Sheila Murphy, of Hanff's publishers Aurum Press, said the author died on Wednesday afternoon in New York City.

Hanff captured the hearts of thousands by charting her correspondence from New York with an antiquarian bookseller in London between 1949 and 1969. The letters between the two ceased when bookseller, Frank Doel, died.

The success of the book, first published in 1971, led to its adaptation as a television drama, a West End play, and then a film starring Anne Bancroft and Anthony Hopkins. It has also been broadcast as a radio play.

In 1992, Hanff completed Letter from New York - an anthology of her monthly broadcasts for the BBC Radio 4 programme Woman's Hour in the 1980s.

Throughout her life, she was fascinated by literary London. In 1974, she wrote The Duchess of Bloomsbury Street which described how it felt to visit the city for the first time.

Hanff had arrived in London to publish 84 Charing Cross Road six months after the bookshop of which she wrote closed in 1971.

Her two other books, Underfoot in Showbusiness and Apple of My Eye look at life in New York.

Ms Murphy said: "Helen was one of the few writers I know who was dearly loved by booksellers.

"84 Charing Cross Road was a great example of the art of snappy letter writing. It's a classic that has never been out of print in 25 years. It's difficult to find classics that have been in print for 10 years.

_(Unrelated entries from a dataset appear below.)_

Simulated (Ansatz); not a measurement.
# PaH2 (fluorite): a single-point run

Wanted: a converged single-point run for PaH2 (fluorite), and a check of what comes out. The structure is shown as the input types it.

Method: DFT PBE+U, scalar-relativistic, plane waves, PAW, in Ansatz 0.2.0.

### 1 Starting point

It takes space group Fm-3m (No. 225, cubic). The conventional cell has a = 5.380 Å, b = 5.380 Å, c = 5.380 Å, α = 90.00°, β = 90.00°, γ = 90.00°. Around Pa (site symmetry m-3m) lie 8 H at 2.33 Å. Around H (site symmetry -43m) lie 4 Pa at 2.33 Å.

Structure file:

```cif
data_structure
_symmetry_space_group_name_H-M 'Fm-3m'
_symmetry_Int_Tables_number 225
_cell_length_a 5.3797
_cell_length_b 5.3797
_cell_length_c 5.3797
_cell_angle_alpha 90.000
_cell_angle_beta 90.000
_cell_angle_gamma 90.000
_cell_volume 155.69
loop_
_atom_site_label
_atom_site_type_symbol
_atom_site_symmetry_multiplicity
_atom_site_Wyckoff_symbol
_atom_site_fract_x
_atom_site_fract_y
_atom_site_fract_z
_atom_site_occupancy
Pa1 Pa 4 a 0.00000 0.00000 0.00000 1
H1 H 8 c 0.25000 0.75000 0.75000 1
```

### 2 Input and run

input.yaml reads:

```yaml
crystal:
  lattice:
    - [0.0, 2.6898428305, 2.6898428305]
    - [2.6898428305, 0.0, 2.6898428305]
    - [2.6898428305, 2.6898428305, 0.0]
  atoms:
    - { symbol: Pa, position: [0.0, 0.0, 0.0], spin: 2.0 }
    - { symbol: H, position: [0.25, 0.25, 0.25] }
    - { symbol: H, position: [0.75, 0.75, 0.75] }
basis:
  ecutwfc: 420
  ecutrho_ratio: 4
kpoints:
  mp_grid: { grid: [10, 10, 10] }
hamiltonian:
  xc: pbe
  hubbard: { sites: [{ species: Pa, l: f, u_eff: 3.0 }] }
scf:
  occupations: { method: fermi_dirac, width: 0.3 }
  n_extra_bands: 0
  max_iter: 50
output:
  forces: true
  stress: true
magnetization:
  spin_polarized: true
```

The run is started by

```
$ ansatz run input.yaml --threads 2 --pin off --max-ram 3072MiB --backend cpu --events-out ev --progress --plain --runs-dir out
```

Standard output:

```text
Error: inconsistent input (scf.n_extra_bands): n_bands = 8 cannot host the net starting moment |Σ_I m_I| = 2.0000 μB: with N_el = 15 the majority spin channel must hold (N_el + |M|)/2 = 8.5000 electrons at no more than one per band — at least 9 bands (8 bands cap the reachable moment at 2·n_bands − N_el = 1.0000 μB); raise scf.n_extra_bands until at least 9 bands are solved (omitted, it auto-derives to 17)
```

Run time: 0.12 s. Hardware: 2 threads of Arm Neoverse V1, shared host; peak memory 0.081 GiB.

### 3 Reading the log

"As long as books are read, people will recommend 84 Charing Cross Road to one another.

"When Helene was last in London five years ago she was on her third generation of fans. Readers had had the book recommended to them by their mothers."

The US-born author lived in Manhattan for most of her life. She had an apartment on East 72nd Street where fans continued to write to her up until her death. She never married and was childless.